Pedal Point Music Blog

Connecting the Dots

Tuesday, October 29, 2019 by William Suit | Uncategorized

My colleagues and I have some rather deep discussions at times while waiting for students to arrive.  While I have my days of wanting to be alone, I more often than not look forward to these conversations.  Such banter stimulates the brain and stirs my creative juices.

One such conversation recently involved student goals and motivation.  In particular, we were chatting about the students who have a goal to be on stage as adults.  In my studio, I used to hear voice students expressing a desire to make the cut on a popular music show on tv.  I've never discouraged anyone with goals, even if I doubted them.  Some teachers do, but I just remember how it felt to have my dreams questioned by adults when I was a child.  More importantly, I remember how it felt to have them nourished by my mom!  She always believed I could accomplish whatever I set out to do.
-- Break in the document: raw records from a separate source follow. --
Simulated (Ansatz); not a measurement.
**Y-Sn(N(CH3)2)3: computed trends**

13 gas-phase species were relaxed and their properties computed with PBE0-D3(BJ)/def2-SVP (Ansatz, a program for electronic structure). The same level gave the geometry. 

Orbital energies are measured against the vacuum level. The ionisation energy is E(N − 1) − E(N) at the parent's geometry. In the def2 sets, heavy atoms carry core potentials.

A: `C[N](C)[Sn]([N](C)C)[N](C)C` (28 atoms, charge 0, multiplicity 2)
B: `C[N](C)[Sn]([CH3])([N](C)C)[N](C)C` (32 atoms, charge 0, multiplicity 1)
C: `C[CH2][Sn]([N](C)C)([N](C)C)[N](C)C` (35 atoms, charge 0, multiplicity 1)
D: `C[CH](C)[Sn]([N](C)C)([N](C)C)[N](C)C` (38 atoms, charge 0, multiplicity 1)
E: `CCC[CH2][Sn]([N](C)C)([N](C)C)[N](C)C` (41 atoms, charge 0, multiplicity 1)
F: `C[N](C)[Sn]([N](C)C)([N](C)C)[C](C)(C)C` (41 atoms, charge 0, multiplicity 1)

That connects a dot instead of erasing it.  No, I'm not on stage before thousands, performing my music.  I'm sitting quietly (well, not that quietly) in a private music school encouraging young students toward goals big and small.  Let me be clear.  I didn't settle for doing this.  I chose to do it, because I love working with people and I absolutely love music!

Recently I attended a "thank you" breakfast with a group that I had sponsored last year through advertising.  I didn't know anyone at the event.  I'm good at starting conversations, but I get really nervous when there is food involved.  So, I found a friendly person and sat down to enjoy the meal.  Shortly thereafter, entertainment was introduced and up to the mic stepped a former student.  I listened with absolute joy to her beautiful voice...a voice I'd nurtured and listened to in my studio a few years before.  Here she was a little bit older now, under a different instructor, and still just a delight to hear.  DOT CONNECTED!  I fully expect I will hear of her in years to come as she enjoys the use of her talents on a bigger stage.

As a teacher I try to stay clearly focused on my purpose.  I sincerely doubt I will ever be famous or enjoy stardom at any level.  Yet, my purpose as an instructor is to connect dots with my students.  I noticed recently that a former student is now an intern at a university, studying engineering.  He was brilliant in his own way at the piano, but piano was not to be his ultimate path.  The study in and of itself helped connect some dots for him in high school.  Another student from many years ago recently expressed how happy she was to have studied piano as a teen and is happily working a different job, is married, but loves using her talents as an accompanist on the weekends.

While the examples could go on, I want to zoom in on connecting dots.  Fame is elusive to most.  When it does come, that person is usually in the right place at the right time with the right talents and experience.  I once had a talent scout tell a student,  "There are 5,000 voices just like yours right now in Nashville trying to 'make it.'  " I was thinking about this the other day and I started thinking about a number of famous composers and musicians:

Bach, Rogers & Hammerstein, Mendelssohn, Prince, Beethoven, Mozart, Weber, Brahms, Schumann, Swift, Grande, Barber, Bartok, Grieg, Legend, Smith, Verdi, Shaw, Lizzo, Copeland, etc. (fill in with your thoughts of famous musicians)

You could just as easily list countless 20th, 21st century names.  Can you name their music mentors and instructors?  Can you name their parents, friends or relatives?  Those people had a profound effect on CONNECTING THE DOTS that made these people so talented and memorable.  Without those mentors and guides, we might never have heard of most of this list.

Visit a museum and take a few moments to stand in front of an impressionist painting.  Do you see the "dots?"  You will if you zoom in and see that this beautiful canvas is full of tiny strokes of the brush and dots, which at a distance and a glance gives your mind an impression of a scene, a moment, a cherished time.  It takes all of those dots to complete the painting and give the impression or illusion of the portrait.

And so it is with you, a parent, a sister, a brother, a nanny, yes, especially a teacher; it is your influence and guidance that makes clear the path of that student in your life.  It is your small encouragement at the hour of exhaustion that ushers the student on toward the dream that seems so elusive.  It is not your place or call to predict what the future holds. It is not your place to capitalize or become famous on the coattails of these talented students.  It is simply your task to be you, to play your role, to be the connecting dot that moves your student, your child, your sibling toward the realization of a dream.  While your dot might not be the largest and may seem insignificant to you, the painting of life would be unfinished without it.